NVidia DDR - II - what speed and bandwidth will it have?

And if the NV30 uses a 128-bit bus, it seems reasonable to assume that their next part will double that to 256bits, and will be designed around the possibilities such a memory subsystem will offer. It's a technological knee, and I suspect many will prefer to shop after nVidia is past it, rather than before. A factor of two in bandwidth is nothing to sneeze at, and should allow for a corresponding increase in performance, if the rest of the design is balanced to take advantage of it.


Good enough reason for me to hold off on the NV30 and see what the NV35 has. Now, I am not for endless waiting for the next leap in technology. if you know there is a better chip around the corner, and wait, then wait, then wait, you'll never have anything. However in this case, being very interested in the NV3X architechure, I would just get the refresh in the spring if it's going to have 256-bit bus, and further refinments.
 
256 bit bus was just what the doctored ordered..especially DDR II powered 256 bit Bus R300's.

High resolution gaming with eye candy cranked.
 
But there's no reason why you can't do the same on a 128-bit bus.

After all, consider this. With DDR2, would you agree that the NV30 could match the R300 if neither FSAA nor anisotropic were used? It should easily be able to do that.

Then, if you look at anisotropic filtering, that doesn't take up so much memory bandwidth as fillrate, so there's no reason why the NV30 still couldn't perform well here.

The real question comes when you're talking about FSAA. But it is still possible to equal (or outperform) the R300's FSAA performance on a 128-bit bus.

Here's on way it might be done:

Every time a triangle completely covers a pixel, only one color value is written, and only one z-value with a direction (similar to Z3...32-bit z + 32 bits for direction). You'd probably have to have an 8-bit stencil elsewhere in memory for this to work.

This would make it so that every FSAA mode, in an ideal circumstance, would take less memory bandwidth than 2x FSAA. In a real-world circumstance in today's games, I doubt even 8x FSAA would usually take more memory bandwidth than 2x FSAA.

You should open up to the possibility that it's more about how smart the architecture is than about the raw bandwidth available.
 
Chalnoth said:
Every time a triangle completely covers a pixel, only one color value is written, and only one z-value with a direction (similar to Z3...32-bit z + 32 bits for direction). You'd probably have to have an 8-bit stencil elsewhere in memory for this to work.

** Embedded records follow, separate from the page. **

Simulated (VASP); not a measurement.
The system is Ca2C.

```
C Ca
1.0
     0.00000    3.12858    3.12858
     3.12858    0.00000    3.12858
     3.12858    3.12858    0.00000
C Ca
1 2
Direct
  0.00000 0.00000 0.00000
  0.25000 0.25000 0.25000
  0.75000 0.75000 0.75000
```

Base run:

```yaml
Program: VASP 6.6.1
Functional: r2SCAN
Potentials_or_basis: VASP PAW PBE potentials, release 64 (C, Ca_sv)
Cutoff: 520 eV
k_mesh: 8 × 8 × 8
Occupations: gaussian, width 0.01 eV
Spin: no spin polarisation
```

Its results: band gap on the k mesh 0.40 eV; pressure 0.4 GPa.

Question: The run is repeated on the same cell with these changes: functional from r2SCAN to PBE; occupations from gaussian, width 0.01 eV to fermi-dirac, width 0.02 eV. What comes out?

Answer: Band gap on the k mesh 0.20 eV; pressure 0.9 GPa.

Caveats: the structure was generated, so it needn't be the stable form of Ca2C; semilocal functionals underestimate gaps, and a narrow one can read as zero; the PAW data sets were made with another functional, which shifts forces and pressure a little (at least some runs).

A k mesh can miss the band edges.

This would make it so that every FSAA mode, in an ideal circumstance, would take less memory bandwidth than 2x FSAA. In a real-world circumstance in today's games, I doubt even 8x FSAA would usually take more memory bandwidth than 2x FSAA.
You're losing me here: How can every FSAA mode take less bandwidth than 2x FSAA? 2x might be compressable, too.
You should open up to the possibility that it's more about how smart the architecture is than about the raw bandwidth available.
Good thing the R300 was designed intelligently and has lots of bandwidth.
 
OpenGL guy said:
You're losing me here: How can every FSAA mode take less bandwidth than 2x FSAA? 2x might be compressable, too.

Sorry, meant less bandwidth than uncompressed 2x.

You should open up to the possibility that it's more about how smart the architecture is than about the raw bandwidth available.
Good thing the R300 was designed intelligently and has lots of bandwidth.

I agree. The R300 is very good with its memory bandwidth (it does more with it than the GeForce4 Ti 4600 does, which is impressive).

But, that doesn't mean that it's not possible to do better.
 
Chalnoth said:
You never know.

The NV30 just might show that a 256-bit bus is indeed overkill...

First off, the NV30 might do very well indeed with a fast 128bit memory system, but that is not to say that the same design decision would have been optimal for, say, the R300.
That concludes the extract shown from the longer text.